The Seawolf design was intended to combat the threat of advanced Soviet ballistic missile submarines such as the Typhoon-class, and attack submarines such as the Akula-class in a deep-ocean environment so their pressure hulls are constructed using HY-100 steel, which is stronger than the HY-80 steel employed in previous classes, to withstand increased sea pressure at greater depths.
Seawolf submarines are larger, faster, and significantly quieter than their predecessor Los Angeles-class submarines, carry a larger weapons load, and have twice as many torpedo tubes. Additionally, the boats can carry up to 50 UGM-109 Tomahawk cruise missiles for attacking land and sea surface targets. The boats also have extensive advanced equipment to permit shallow water operations and they utilize the more cutting-edge ARCI Modified AN/BSY-2 combat system, which includes a larger spherical sonar array, a wide aperture array (WAA), and a new towed-array sonar. The BSY-2 is a fully integrated system used for sonar tracking, monitoring, and launch of all on-board weapons, including Mk 48 ADCAP/ADCAP MOD torpedoes, Tomahawk missiles, and mines. Each submarine is powered by a single S6W nuclear reactor, delivering 45,000 hp (34 MW) to a low-noise pump jet.
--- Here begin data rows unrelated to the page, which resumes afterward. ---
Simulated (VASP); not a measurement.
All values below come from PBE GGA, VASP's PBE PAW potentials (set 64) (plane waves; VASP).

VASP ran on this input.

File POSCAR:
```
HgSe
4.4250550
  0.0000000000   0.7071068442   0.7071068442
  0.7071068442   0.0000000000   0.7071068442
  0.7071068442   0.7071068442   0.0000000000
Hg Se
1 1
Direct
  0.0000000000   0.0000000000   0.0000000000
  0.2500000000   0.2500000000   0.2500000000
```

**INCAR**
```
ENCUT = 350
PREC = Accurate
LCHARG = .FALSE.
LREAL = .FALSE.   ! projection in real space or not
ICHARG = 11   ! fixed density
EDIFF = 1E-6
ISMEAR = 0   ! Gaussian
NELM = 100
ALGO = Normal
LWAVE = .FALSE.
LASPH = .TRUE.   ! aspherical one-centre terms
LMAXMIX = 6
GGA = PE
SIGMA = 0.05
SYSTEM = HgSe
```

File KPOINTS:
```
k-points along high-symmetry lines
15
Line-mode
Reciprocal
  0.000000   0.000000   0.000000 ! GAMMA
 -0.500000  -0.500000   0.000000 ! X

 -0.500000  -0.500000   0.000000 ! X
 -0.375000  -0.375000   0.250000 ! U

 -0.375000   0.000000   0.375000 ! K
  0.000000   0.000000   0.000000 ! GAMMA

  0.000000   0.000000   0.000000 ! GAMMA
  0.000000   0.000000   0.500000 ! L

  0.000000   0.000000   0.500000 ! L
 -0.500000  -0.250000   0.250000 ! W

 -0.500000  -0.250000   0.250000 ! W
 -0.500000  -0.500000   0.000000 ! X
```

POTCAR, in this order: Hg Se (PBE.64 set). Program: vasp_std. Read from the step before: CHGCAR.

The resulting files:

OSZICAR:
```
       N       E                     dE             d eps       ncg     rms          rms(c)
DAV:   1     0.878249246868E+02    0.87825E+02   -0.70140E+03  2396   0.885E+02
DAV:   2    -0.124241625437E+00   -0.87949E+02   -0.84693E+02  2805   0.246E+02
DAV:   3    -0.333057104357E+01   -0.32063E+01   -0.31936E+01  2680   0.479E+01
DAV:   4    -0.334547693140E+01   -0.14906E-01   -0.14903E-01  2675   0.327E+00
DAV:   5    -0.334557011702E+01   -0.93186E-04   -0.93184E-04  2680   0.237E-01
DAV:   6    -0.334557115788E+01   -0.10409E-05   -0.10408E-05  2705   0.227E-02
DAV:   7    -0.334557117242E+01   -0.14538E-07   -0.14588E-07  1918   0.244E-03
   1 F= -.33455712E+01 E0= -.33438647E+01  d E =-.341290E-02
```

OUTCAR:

As a result of their advanced design, however, Seawolf submarines were considerably more expensive than their earlier counterparts. The projected cost for 12 submarines of this class was $33.6 billion, however, construction ceased at three boats when the Cold War ended.
In the late 1980s, the U.S. Navy had been confronted with a crisis because the Soviet Union had received information from the Walker family spy ring that the Navy could track its submarines through excessive propeller noise, or cavitation. As a result, the Soviet Union sought advanced Western machinery to make higher quality and quieter submarine props. Consequently, in 1981, the Japanese company Toshiba sold propeller milling machinery, which now is a relatively common nine-axis CNC milling machine, to the Soviet Union via the Norwegian Kongsberg Corporation. Subsequently, by the mid-1980s, the Soviet Union’s more advanced prop milling machinery began to make its presence felt with new Akula-class submarines exhibiting a “steep drop in broadband acoustic noise profiles” rendering them more difficult to pick up on USN Sonars. One government source told the Los Angeles Times, “the submarines started to get stealthier only after the Toshiba stuff went in.” On top of running more quietly, the Akula class could dive to depths of up to two thousand feet while the U.S. Navy’s frontline submarines, the Los Angeles class were limited to only 1480 feet.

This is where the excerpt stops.